Quality Engineering Basics: Incident Reports
Part 10 of Quality Engineering Basics. Let's talk about incident reports!
Incident reports1 allow us to examine production failures by reviewing what happened, identifying and analyzing the contributing factors, and determining process improvements to prevent or mitigate future events. These are meant to be blameless, to understand what went wrong and learn from the experience.
Additionally, incident reports can be used to update internal and external stakeholders, such as executive leadership or affected customers.
If done right, here’s what to expect from an effective incident report process:
Investing the time to write them (and follow through on the action items) now will result in fewer incidents in the future.
Less time spent putting out production fires. 🔥
Less time spent writing incident reports.
More time for other stuff.
Better quality!
Stakeholders feel informed about what’s happening and have the necessary information.
Less time spent digging up answers to questions like “How many users were impacted by that thing last month?” or “What’s this blip in our key metrics?”
Clear justification for working on process improvements or paying down technical debt.
If incident A caused X, Y, and Z and the cost of the work is less than the damage to X, Y, and Z, stakeholders are usually more willing to approve this type of work than without the data. Over time, they will often recognize the value of preemptively doing this work.
The Challenge
Incident reports often get a bad reputation. A few years ago, I heard numerous complaints from developers when I rolled out a standardized process2 requiring an incident report for any production bug at or above a specific priority. Some teams had significantly more than others, and they felt this was an undue burden.
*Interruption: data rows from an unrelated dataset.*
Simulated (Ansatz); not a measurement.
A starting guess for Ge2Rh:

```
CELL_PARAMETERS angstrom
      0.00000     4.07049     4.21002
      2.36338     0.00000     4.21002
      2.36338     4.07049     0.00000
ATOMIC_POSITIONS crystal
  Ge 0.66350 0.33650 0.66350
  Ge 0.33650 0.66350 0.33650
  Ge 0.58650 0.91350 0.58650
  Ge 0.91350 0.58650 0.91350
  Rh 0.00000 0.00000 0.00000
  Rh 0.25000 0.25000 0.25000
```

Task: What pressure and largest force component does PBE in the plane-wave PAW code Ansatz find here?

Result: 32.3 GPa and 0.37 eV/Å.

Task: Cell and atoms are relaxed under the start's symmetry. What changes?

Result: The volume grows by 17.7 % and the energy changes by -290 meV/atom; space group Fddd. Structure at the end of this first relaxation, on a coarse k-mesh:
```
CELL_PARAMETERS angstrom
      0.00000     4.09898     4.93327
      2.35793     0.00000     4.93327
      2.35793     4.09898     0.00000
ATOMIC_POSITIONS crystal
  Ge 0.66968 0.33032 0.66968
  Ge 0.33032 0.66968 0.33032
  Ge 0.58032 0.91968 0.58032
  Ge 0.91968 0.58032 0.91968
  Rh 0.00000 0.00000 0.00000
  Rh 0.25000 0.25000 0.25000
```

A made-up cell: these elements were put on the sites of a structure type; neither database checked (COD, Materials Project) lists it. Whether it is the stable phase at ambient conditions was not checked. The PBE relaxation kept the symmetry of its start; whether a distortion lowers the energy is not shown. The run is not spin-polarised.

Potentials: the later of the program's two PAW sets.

The company or organization has to be willing to allocate the time, with the expectation and understanding that the incident reports will lead to more work (action items), which will lead to better quality and freed-up time later on.
Some common complaints were:
This is too much work; we should be coding new features instead.
No one ever reads these, so why bother?
Nothing ever comes out of these; it’s a waste of time.
The Solution
There is no universal solution for getting people to love writing incident reports. The most important thing is to demonstrate the reports' effects and remember that they are meant to be a blameless opportunity to seek ways to do better in the future.
When I faced all those complaints, I started by addressing the fallacy of “too much work; we should be coding new features instead.” I pointed out that by identifying ways to prevent future issues, we’d have more time for feature work in the future and better quality.
I also ensured everyone knew that I read them—every. single. one. And I encouraged the appropriate engineering managers and VPs to read them and provide comments and feedback.
As for lack of outcome? Previously, when these were done, the action items were in a list in a Confluence doc or email, never to be reviewed or prioritized. I addressed this by requiring each action item to be reported in Jira as part of writing the incident report. These were then later reviewed and prioritized by the appropriate scrum team. Additionally, I created reports showing how many incident report action items were completed.
That team that had to write 10x more than other teams? They realized how much time they were spending fixing production issues and that they could regain some of this by dedicating time to understanding how to prevent and mitigate future problems. By doing this, they significantly improved their testing and release processes. These changes dramatically reduced the number of high-priority production issues and the mean time to repair production issues.
Incident Report Process
For an effective process, here are the key bits you’ll need to determine:
Criteria for required incident reports.
Person(s) responsible for:
writing the incident report(s).
collaboration on report(s).
reviewing the report(s).
Action item tracking and reporting.
How will you track and report action items?
Incident Report Template
Example
Criteria: Incident reports are required for any P0 production issue, failed deployment, or issue requiring immediate intervention. Optional for P1 issues, depending on the visibility of the problem.
Person(s) responsible:
Writing: A cross-functional team from dev, qa, and ops.
Collaboration: team members as needed.
Reviewing: team manager, VP of Engineering.
Action Items: AIs will be tracked in the same system as other engineering (product development) work.
Incident Report Template: example template (feel free to make a copy and customize it to make it work for you.)
Conversation Starters:
Have you ever written an incident report or postmortem? What did you learn?
Incident Reports are often the purview of development teams or operations. Why should quality engineers be involved?
Up Next
This is the penultimate post for Quality Engineering Basics. Next, we’ll examine how these ten topics can be a foundation for quality engineering best practices and processes.
Like this article? Click the ♥️ button to let me know!
Or leave a comment 💬 and share your thoughts.
xo,
Brie
PS. If you’d like to support my writing and my work on QUALITY BOSS, you can show appreciation by leaving me a tip through Ko-fi.
Coaching/Mentoring: Want to work with me? Book a call here to discuss getting started.
My areas of expertise and interest are leadership development, conquering impostor syndrome, values exploration, goal setting, and creating habits & systems. And, of course, Quality Engineering. 🐞
These can also be called postmortems or even retrospectives. However, since both postmortems and retros are often done at the project or release level, I prefer the term incident report as a more explicit, unique name.
I borrowed heavily from Google’s postmortem process when I created my first standardized incident report process.